Improving the starting pitching, re-signing Chris Davis, and upgrading corner outfield production top the consensus list of priorities as the Orioles’ offseason needs.
Though maddeningly inconsistent during the 2015 season following the free-agent departures of Nelson Cruz and Nick Markakis, the Baltimore lineup still produced eight more runs than it did a year ago. A bullpen that didn’t retain postseason standout Andrew Miller finished third in the American League with a 3.21 ERA, only slightly worse than its 3.10 mark in 2014.
But an Orioles starting rotation that finished fifth in the AL with a 3.61 ERA in 2014 was almost a full run worse with a 4.53 mark that ranked 14th out of 15 AL clubs this past season.
That explains much of the Orioles’ drop-off in a nutshell, right?
Not exactly, even if the starting rotation clearly needs to be upgraded this winter.
Below is a look at a mystery team compared to the Orioles in just a few categories with their 2015 AL rankings included in parentheses:
|| Mystery team
|| 724 (6th)
|| 713 (7th)
|| 4.34 (12th)
|| 4.53 (14th)
|| 4.32 (12th)
|| 4.47 (14th)
|| 71 (14th)
|| 72 (11th)
|| 2.72 (1st)
|| 3.21 (3rd)
|| 3.56 (4th)
|| 3.48 (3rd)
|| 3.73 (3rd)
|| 4.05 (8th)
|| 4.04 (6th)
|| 4.11 (10th)
Though you’d conclude that the mystery team was better than the Orioles in 2015 — by 14 wins, in fact — the comparison shows two clubs sharing a similar profile in terms of runs scored and a reliance on a strong bullpen to overcome below-average starting pitching. But the smaller gap between these clubs in FIP (Fielding Independent Pitching) compared to the difference in ERA helps illustrate arguably the biggest difference between the Orioles and the World Series champion Kansas City Royals in 2015.
Now, traditional fielding statistics — that don’t take into account factors such as range, arm strength, and an ability to make the more difficult plays — would suggest the Orioles were the best defensive team in the league in 2015 as they committed the fewest errors of any AL club and owned the highest fielding percentage. Meanwhile, the Royals committed 11 more errors and ranked only sixth in fielding percentage.
But a deeper look indicates the Royals were vastly superior to Baltimore in the field, leading the AL with 52 defensive runs saved (numbers constructed by Baseball Info Solutions) while the Orioles finished 11th at minus-9. On their way to its first AL East title in 17 years, Buck Showalter’s club led the league with 50 defensive runs saved a year ago.
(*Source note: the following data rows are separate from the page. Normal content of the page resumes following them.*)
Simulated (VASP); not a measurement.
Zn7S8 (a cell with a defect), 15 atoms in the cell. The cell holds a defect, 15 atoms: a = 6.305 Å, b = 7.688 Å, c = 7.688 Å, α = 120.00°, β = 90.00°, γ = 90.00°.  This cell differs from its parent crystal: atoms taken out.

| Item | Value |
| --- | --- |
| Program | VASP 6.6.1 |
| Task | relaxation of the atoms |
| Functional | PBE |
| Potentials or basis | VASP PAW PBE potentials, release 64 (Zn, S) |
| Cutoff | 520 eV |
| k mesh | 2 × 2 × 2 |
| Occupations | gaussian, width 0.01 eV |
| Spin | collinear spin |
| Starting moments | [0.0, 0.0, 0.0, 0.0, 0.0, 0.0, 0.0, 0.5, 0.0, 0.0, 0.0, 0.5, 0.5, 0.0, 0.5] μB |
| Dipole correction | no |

This sterling defense in 2014 helped make an average Baltimore starting rotation that owned the 14th-worst FIP (4.18) in the AL one of the league’s best in terms of ERA with a 3.61 mark that ranked fifth. In other words, superb defense helped compensate for starting pitchers who still finished in the bottom third of the AL in strikeouts, walks, and home runs allowed.
So, what happened to the defense in 2015?
Using defensive runs saved — only one metric, but viewed by many as a reliable one — below is a position-by-position look at how the Orioles performed in 2014 compared to 2015:
According to defensive runs saved, the Orioles improved at only two positions in 2015: catcher and third base. Caleb Joseph starting the majority of the games led to the overall improvement at catcher as he finished second on the club with 12 defensive runs saved in 2015. The overall improvement at the hot corner should come as no surprise with a healthy Manny Machado starting all but six games at third base and leading the club with 13 defensive runs saved overall in 2015.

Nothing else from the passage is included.